The Superintendent’s request would increase school division expenditures by four percent, or two percent above inflation, beginning next July 1. The proposed investment of $194.3 million would increase funding to broaden student learning opportunities, close the achievement gap, add counselors and a security coordinator, and more efficiently use school resources.

In addressing the achievement gap, the Superintendent told the School Board, “We can and will do better, one student at a time. We can be the exception to the rule of discrimination that hamstrings the greatness of our work.”

Revenues currently are projected at $193.7 million and are subject to change as preliminary estimates are finalized. Local revenue from Albemarle County would increase by 3.9 percent; state revenues will jump by five percent; and revenues from the federal government are expected to be flat. The increase in state revenue will fund 26 percent of next year’s $14,104 estimated per pupil cost in Albemarle County. Prior to the recession, the state regularly funded 30 percent and more of these costs.

The difference between expenditures and revenues of $642,975 is one of the most modest funding gaps in several years, comprising less than one percent of the funding request.

Haas noted the strong academic performance of students and teachers as reflected in on-time graduation rates, SAT scores, and college readiness assessments that are among the best in Virginia and the nation.

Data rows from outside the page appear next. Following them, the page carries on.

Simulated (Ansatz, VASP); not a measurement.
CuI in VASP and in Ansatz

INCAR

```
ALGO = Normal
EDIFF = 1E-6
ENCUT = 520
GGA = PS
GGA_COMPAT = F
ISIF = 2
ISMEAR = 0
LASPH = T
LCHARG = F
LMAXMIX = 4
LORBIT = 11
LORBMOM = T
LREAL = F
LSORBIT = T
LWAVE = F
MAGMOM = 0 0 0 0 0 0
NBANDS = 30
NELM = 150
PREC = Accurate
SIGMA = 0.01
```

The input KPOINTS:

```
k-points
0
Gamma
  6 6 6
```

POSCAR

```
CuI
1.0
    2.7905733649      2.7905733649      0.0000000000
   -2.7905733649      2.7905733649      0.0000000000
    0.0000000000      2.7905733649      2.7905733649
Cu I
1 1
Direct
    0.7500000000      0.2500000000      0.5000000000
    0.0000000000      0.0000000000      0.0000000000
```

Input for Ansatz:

“Even more important than these results will be our leadership as innovators,” he said. “That will come from investments that touch every student. If we truly are to be the catalyst for economic development and prosperity here in our county, our instructional model needs to fit contemporary demands,” Haas said.

Among the new proposals in the funding request:

  • An expansion of Center One at Seminole Place from 24 students to 60;
  • The re-establishment of a Junior ROTC Program at Monticello High School;
  • The addition of world language programs at two more elementary schools; and
  • Expansion of the division’s culturally responsive teaching program.

Also:

  • The replacement of the division’s current Gifted Education Program, which serves under 10 percent of students with a new talent development program that will benefit every student;
  • The phasing in of increased student counseling services in elementary schools;
  • An additional full-time mental health counselor at the middle school level;
  • The addition of a school security coordinator; and
  • A pilot program to promote a more stable learning environment for children by allowing kindergarten students to remain in their original school even if their family relocates to an attendance zone of a different school.

And:

  • An increase in bus driver compensation to eliminate current driver shortages that have resulted in the cancellation of field trips and after-school tutoring programs and added as much as 30 minutes to travel time for students;
  • The employment of retired teachers to reduce the current shortage of qualified substitute teachers and to create a permanent corps of highly experienced educators to maintain student learning at a high level; and
  • A reduction in tuition paid by teachers who live outside the county and who desire to have their children attend county schools. This will strengthen the division’s teacher retention practices, Haas said.

Noting that education is a “people enterprise,” Haas reported that the bulk of his funding request, 85 percent, is needed to support employee compensation and benefits. That includes $2 million to fund a 2.3 percent raise for teachers and $1.1 million for a 2.3 percent raise plus merit for classified staff.

When taking into account all mandated spending and operational requirements, less than two percent of the funding request is devoted to new proposals.

The School Board will hold two work sessions next week on the funding request, on Tuesday, January 22, and Thursday, January 24. The Board will hold a public hearing on the budget on Tuesday, January 29. All meetings will be held in the county office building at 401 McIntire Road in Charlottesville, beginning at 6:30 p.m.

The Board will approve a budget in early February, sending it on to the Board of Supervisors, and is expected to adopt a final budget for the 2019-20 school year later in the spring.